New moves to stop illegal phoenix company activity

Research into Phoenix Companies aims to recommend regulatory or policy changes that could minimise the practice.

Phoenix companies arise from the ashes of collapses that leave creditors, customers and tax authorities owed money, but new moves to stop the serial offenders are being planned.

Each year in Australia, around 9000 companies go to the wall. In many cases, these are legitimate failures by honest people who then, in good conscience, apply those learnings to their next venture in the hope of making it a success.

In some cases, however, the story is not about redemption and renewal. These failures are less well intentioned, with company directors deliberately liquidating the company to avoid paying debts, leaving behind a trail of creditors, and transferring the business to a new entity known as a “phoenix” company.

Regulators have increased their focus on phoenix activity because of the huge financial losses in its wake, and the Regulating Fraudulent Phoenix Activity project funded by an Australian Research Council Discovery Grant recommends a multi-faceted counterattack.

The research team was led by University of Melbourne Law School professor Helen Anderson, who will tell the CPA Australia Public Practice Conference in May how public practitioners face greater regulator scrutiny because of phoenix activity.

Who are the victims of phoenix activity?

Anderson looked at the strategies used by some directors to rebirth their business activities and avoid creditors and tax liabilities.

She says the aim was not to understand the prevalence of phoenix activity, but to recommend any regulatory or policy changes that could minimise the practice. As Anderson says, it’s not clear if this is a “A$100 million or A$1 billion” problem.

What she does know is that since her study started she has been flooded with calls from victims of phoenix scenarios, who have googled “phoenix companies” and seen her name associated with the study. Typically these people are creditors who have seen directors move from one company structure to another to avoid their liabilities.

“These are all victim calls, and I get about one a week,” says Anderson. 

“They are often people whose own businesses have collapsed because they haven’t been paid by these people. They are angry because they have done the right thing, and they see the person who didn’t pay them still in their nice house, thriving and often still running a business, often from the same premises but with a new business name.”

Types of phoenix activity in Australia

Anderson and her team identified five types of phoenix business activity in Australia, three of which are illegal.

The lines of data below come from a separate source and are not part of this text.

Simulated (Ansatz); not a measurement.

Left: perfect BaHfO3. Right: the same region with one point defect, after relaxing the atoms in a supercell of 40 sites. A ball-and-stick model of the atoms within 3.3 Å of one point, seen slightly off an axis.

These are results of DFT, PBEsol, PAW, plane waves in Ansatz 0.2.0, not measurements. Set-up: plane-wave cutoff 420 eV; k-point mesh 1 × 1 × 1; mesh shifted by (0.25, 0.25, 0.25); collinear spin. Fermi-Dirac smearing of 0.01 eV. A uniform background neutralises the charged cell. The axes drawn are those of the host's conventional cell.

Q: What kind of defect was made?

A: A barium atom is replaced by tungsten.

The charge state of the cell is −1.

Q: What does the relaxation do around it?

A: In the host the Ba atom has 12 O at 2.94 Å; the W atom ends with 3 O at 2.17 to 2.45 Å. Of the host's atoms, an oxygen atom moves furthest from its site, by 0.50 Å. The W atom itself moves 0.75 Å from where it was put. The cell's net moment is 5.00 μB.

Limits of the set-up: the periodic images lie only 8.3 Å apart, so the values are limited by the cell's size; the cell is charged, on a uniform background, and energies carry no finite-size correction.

The first – legal – type of phoenix is often termed “business rescue.” This is when a company is in financial trouble and is placed in liquidation or administration, and the same controllers transfer the assets to a new entity and carry on the business. In this type there is no intention to defraud creditors, including employees, and the action is taken to save the business, and not the company.

The second legal phoenix is called “problematic” because it is technically legal but involves the repeated resurrection of the business by inept entrepreneurs at the expense of creditors. 

The difference between the business rescue and problematic phoenix example is that in the problematic case the impetus for liquidating the company could be for the director to avoid liability for a breach of duty, and while there may no intention to avoid the debts of the old company, in practice many creditors and employees are hurt in the process.

In the third illegal example, a person sets up a business intending it to be a success but is persuaded by an adviser – usually an accountant or lawyer – that they can purchase the company assets for an undervalue by a new company. This is illegal because the directors have breached their duty to the failed company.

In this example the business is founded and operated legally and then runs into financial difficulties. As a solution to this the business owner then forms a second, new company which purchases the assets of the original company at below fair value. This is illegal because the owner, as a director, has breached a duty of care. 

A fourth example is an escalation of the above, but a major difference is that the business person deliberately sets up the company to fail, and uses the failure as a way of avoiding tax liabilities and employee wages and entitlements.

The fifth example is the most extreme, involving illegal activity such as GST fraud, the misuse of migrant labour, and underpayments. 

“This is complex and illegal,” says Anderson. “Just about every rort in the book is being employed.”

While difficult to quantify the incidence of each type of phoenix, a 2015 submission from the Australian Taxation Office to the Senate Standing Committee on Economics Inquiry into Insolvency in the Australian Construction Industry sheds some light on the extent of the problem.

The ATO reported it had identified 3355 people who controlled over 13,000 companies with a history of insolvency in the construction industry. This group had more than A$2 billion in debt written off and claimed A$1.3 billion in GST credits in the four years from 2010.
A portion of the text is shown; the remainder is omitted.